The Indian central government announced the removal of excise duty on petrol blended with 22% ethanol [1].
This policy shift aims to reduce the country's reliance on imported crude oil while lowering the cost of fuel for citizens. By incentivizing the use of domestically produced ethanol, the government seeks to promote cleaner energy alternatives and potentially decrease retail prices at the pump.
The decision focuses specifically on fuel containing a 22% ethanol blend [1]. This move comes as fuel costs remain a significant economic pressure for many households across the country. In some Indian cities, petrol prices have already crossed ₹115 per litre [2].
There is currently a discrepancy regarding how quickly this tax waiver will translate into lower costs for drivers. Some reports suggest the waiver is expected to help bring down fuel prices [1]. However, other data indicates that petrol prices have remained unchanged across major cities, remaining above the ₹115 per litre mark [2].
The government's strategy relies on the transition to higher ethanol blends to achieve environmental goals. Ethanol is a renewable fuel produced from biomass, which reduces the carbon footprint of internal combustion engines compared to pure gasoline.

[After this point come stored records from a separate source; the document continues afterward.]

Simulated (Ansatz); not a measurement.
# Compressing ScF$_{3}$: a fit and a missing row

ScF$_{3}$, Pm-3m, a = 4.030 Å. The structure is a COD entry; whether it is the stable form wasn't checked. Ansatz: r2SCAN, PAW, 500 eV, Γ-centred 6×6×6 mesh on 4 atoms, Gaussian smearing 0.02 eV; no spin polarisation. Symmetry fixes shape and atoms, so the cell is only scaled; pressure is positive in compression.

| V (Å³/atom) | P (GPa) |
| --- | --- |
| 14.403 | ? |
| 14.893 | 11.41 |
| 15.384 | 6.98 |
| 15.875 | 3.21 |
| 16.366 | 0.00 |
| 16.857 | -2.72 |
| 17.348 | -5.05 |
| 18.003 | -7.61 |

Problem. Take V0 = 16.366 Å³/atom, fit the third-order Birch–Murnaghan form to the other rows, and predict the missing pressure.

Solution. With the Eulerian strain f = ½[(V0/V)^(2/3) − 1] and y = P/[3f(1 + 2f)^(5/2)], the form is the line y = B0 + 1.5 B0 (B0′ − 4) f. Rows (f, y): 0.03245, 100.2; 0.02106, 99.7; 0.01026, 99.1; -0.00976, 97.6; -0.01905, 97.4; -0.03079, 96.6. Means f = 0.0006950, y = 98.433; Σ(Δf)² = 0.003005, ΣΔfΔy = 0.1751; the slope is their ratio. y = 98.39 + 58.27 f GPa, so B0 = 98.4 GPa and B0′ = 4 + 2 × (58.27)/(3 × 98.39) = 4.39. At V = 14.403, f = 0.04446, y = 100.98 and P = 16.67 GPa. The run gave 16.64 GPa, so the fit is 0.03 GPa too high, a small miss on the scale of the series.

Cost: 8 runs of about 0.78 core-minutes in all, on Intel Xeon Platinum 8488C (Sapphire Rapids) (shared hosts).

Whether the excise duty removal leads to immediate retail relief depends on how oil marketing companies pass the tax savings to the consumer. The central government has not provided a specific timeline for when the price reductions will be fully realized across all regions.
“The Indian central government announced the removal of excise duty on petrol blended with 22% ethanol.”
This policy represents a strategic pivot toward energy independence and decarbonization. By removing taxes on high-ethanol blends, India is attempting to stimulate a domestic biofuel market to hedge against volatile global oil prices. However, the lag between tax removal and retail price drops suggests that market mechanisms or distributor margins may offset the immediate benefits to the consumer.